I truly have no idea what you are saying (and probably not even what I am saying), but I suspect: a) You are calling IO the target category of applying the functor IO [taking a to IO a and (a->b) to (IO a -> IO b)] to Hask. b) This category is hardly bereft, nor discrete. Its morphisms are IO a -> IO b. Maybe you are thinking that it becomes an empty category after some fixed point process where you strip off the IO with repeated joins (or runIOs)? Remember there can be arbitrarily many nestings of IO, so that main :: IO (IO (IO Int)) is (a program that when run returns)^3 an Int. This is a stream with no finite least fixed point. c) What you are calling a "bereft" category is an empty category. Without (identity) morphisms, there can be no objects. There is only one such category (the empty category), so naturally any two such are isomorphic (for what it's worth, which I suspect is not much). Dan Gregg Reynolds wrote:
I'm working on a radically different way of looking at IO. Before I post it and make a fool of myself, I'd appreciate a reality check on the following points:
a) Can IO be thought of as a category? I think the answer is yes.
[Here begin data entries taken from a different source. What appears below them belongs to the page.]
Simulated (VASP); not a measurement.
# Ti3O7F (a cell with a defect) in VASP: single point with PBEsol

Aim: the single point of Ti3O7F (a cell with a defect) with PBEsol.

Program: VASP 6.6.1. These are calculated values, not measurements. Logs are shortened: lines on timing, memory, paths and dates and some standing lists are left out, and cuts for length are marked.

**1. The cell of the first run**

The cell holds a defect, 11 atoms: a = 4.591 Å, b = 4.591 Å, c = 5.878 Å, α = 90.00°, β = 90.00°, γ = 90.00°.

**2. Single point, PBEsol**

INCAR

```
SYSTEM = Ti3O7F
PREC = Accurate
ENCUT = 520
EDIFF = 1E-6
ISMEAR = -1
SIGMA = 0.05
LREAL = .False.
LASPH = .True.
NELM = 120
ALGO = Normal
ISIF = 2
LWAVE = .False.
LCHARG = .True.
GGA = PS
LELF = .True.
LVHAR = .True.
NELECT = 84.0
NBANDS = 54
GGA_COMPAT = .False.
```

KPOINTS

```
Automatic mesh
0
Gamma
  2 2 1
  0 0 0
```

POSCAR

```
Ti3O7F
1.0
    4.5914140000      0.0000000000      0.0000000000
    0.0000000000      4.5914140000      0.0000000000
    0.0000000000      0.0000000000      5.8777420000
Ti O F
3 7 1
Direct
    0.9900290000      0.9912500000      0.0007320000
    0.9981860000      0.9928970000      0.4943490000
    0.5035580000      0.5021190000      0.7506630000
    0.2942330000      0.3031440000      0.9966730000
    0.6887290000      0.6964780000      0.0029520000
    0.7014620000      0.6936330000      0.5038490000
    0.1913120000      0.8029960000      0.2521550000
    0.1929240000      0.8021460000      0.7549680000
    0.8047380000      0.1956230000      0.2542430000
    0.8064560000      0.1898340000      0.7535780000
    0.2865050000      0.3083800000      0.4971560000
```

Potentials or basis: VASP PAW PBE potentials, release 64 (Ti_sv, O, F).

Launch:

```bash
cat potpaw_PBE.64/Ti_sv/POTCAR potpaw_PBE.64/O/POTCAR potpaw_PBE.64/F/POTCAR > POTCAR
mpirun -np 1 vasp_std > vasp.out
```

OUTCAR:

b) If it is a category, what are its morphisms? I think the answer is: it has no morphisms. The morphisms available are natural transformations or functors, and thus not /in/ the category. Alternatively: we have no means of directly naming its values, so the only way we can operate on its values is to use morphisms from the outside (operating on construction expressions qua morphisms.)
c) All categories with no morphisms ("bereft categories"?) are isomorphic (to each other). I think yes.